The shadow of Web3 is now looming on the horizon. It is already presenting itself as a new revolution, 25 years after the arrival of the Internet, from which our societies are only just beginning to recover. A new stage of decentralisation and disintermediation, a reaffirmation of Internet user’s freedoms (robbed by Web 2.0 and its major predators), a revolution in the monetary system, the democratisation inherent in the new model… There is enough to frighten the powers (banks, multinationals, big tech) which were beginning to regain control of the Internet with large-scale regulation and control of the circulation of ideas. And now a new wave of transformation promises to sweep away the beautiful new walls that had been built, transforming citizen web 1.0 into merchant web 2.0 and channelling revenues to a few large new tech companies.
In the perspective of this new stage of transformation (and in the vein of the trend of “return to reality” that we identified in October 2020), we anticipate that the West is about to be seized by huge doubt as to the relevance of part of the transition/innovation projects and enterprises. This vast crisis will result from the questioning of all the players, including (or even in particular) the champions of the transition, namely big tech, which we believe is preparing to join the anti-progress camp.
Chronicle of a crisis foretold: the rise in key interest rates
The trigger for this vast questioning is already known. It is the increase in key interest rates of the American and European central banks. Everything is being done to postpone it as long as possible and to continue to support companies and purchasing power for as long as possible. But the huge amounts of liquidity created by the crossfire of all the monetary and fiscal weapons at the disposal of central banks and governments (low taxation, increased public spending, indebtedness, monetisation of debts, interest rates at the bottom) lead to a monetary devaluation which contributes to the inflationary trend we know. The problem is that the worse inflation gets, the more expensive it is to run the economy in terms of social welfare and production costs, reducing the impact of the effort made.
With 6.7% inflation in the US in November, the population will not last much longer despite the 1.7 trillion of Biden’s social and environmental plan, the efficiency of which will be diluted in the ocean of debt, inflation and evaporation resulting from the difficulties of controlling the allocation of funds (in which pockets will these sums really end up?). The Fed has therefore already started to tighten policy and is continuing to do so. As for rates, three increases are expected in 2022. On the ECB side, lower inflation and a more optimistic speech on its transitory nature help it to project a first rate hike in 2023 only. But the euro is already losing value against the dollar and it is likely that this gap (currently welcome to boost European exports) will become a problem if US rate hikes depreciate the European currency too much against the dollar, forcing the ECB to follow the Fed earlier than it currently expects.
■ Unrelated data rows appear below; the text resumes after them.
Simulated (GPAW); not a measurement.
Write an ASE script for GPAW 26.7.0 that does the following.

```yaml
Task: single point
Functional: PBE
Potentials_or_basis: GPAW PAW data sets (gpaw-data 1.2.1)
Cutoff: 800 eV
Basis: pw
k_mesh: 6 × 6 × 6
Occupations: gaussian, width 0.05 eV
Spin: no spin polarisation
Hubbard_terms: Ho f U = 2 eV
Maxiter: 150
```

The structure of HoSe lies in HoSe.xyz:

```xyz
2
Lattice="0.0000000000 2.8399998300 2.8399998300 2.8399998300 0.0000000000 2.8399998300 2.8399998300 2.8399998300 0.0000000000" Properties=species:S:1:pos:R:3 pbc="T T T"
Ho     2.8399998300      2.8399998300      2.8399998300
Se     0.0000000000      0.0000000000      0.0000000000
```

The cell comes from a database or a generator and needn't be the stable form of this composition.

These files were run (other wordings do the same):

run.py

We therefore anticipate that by mid-2022 at the latest (but not before the end of April, during which the French elections will take place), a rise in rates will burst the Western financial markets bubble largely led by technology stocks, closing the stock market chapter of the last decade, and forcing a rethink of all digital transition strategies… even Bank of America is now saying so.
At that point, the West will have to take stock of the headlong rush it has made to remain in pole position at the global level and note that it is increasingly lagging behind the technological progress led by Asia (and not only China) despite (or even because of) the stratospheric debt into which this race has dragged it.
6G: Capitulation on 5G cannot lead to victory on 6G
It was with 5G that the West was overtaken by China in 2018. Even if America seems to be going upstream by mobilising a “Western” camp (the open RAN we have already mentioned) and sanctioning the competition (Huawei), this is in fact what we call a “capitulation” because “fair competition” has ended. By launching the race to the 6G, the US is trying another technique to regain its leadership position: while 5G is far from being deployed (70% of 5G subscribers are in China and even if coverage is improving rapidly in Europe and the US, numerous hassles are keeping deployment prospects at bay) and no one yet knows what 6G could be used for, the race is already on to impose its technologies and flagships in the negotiation of future international standards at a cost of billions of dollars. The aim is clearly no longer to provide society with the needed tools to function better, but to beat systemic rivals; worse, the energy and money devoted to 6G are inevitably a loss for the deployment of 5G, which is essential to the digital transition and the competitiveness of Western companies. As Khmer Times (Vietnamese) reminds us, “6G should not be a geopolitical battleground”.